Have you spent some time on Twitter lately? So strange that politics is the main topic in so many tweets these days... Can we do something about it? YES!
I follow 124 tweeps at the time of this writing. You can see a list of them here. 200 of the most recent tweets for each account have been collected using the Twitter API. Here is what each row of our dataset contains:
Only the text will be useful for us here. Feel free to use the other fields as well!

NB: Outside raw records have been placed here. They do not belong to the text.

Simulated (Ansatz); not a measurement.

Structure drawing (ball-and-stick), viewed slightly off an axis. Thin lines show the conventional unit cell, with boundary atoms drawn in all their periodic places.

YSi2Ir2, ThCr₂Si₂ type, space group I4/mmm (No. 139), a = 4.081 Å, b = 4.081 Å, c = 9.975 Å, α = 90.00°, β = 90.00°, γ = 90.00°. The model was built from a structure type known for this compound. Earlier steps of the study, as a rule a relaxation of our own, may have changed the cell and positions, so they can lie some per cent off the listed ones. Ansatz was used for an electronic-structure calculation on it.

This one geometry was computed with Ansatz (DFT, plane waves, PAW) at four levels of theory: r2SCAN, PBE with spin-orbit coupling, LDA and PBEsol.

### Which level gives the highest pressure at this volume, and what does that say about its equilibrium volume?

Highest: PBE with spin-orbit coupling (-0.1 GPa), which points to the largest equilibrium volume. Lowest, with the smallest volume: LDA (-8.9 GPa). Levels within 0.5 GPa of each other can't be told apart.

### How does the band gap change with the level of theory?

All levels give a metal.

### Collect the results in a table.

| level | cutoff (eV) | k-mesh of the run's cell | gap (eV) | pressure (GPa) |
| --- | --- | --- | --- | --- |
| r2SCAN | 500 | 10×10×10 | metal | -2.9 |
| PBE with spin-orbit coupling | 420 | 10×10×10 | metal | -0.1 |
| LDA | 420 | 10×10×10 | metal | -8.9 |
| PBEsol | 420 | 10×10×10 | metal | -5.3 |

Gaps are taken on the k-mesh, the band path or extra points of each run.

Make sure you have installed and loaded the following libraries:
In [4]:
library(tm)
library(dplyr)
library(RColorBrewer)
library(wordcloud)
library(ggplot2)
library(SnowballC)
library(topicmodels)
library(LDAvis)
Let's setup R and make our results reproducible.
In [5]:
seed <- 42
set.seed(seed)
theme_set(theme_minimal())
options(warn=-1)
In [6]:
df <- read.csv("data/tweets.csv", header = T, stringsAsFactors = F)
Since our dataset is pretty well sorted (by username) we would love to randomize it a bit and tell R that created_at
is an actual date field:
In [7]:
df <- df[sample(nrow(df)),]
rownames(df) <- 1:nrow(df)
In [8]:
df$created_at <- as.Date(df$created_at)
In [9]:
dim(df)
In [10]:
tweets <- iconv(df$text, to = "ASCII", sub = " ")
train_tweets <- tweets[1:(nrow(df) - 10)]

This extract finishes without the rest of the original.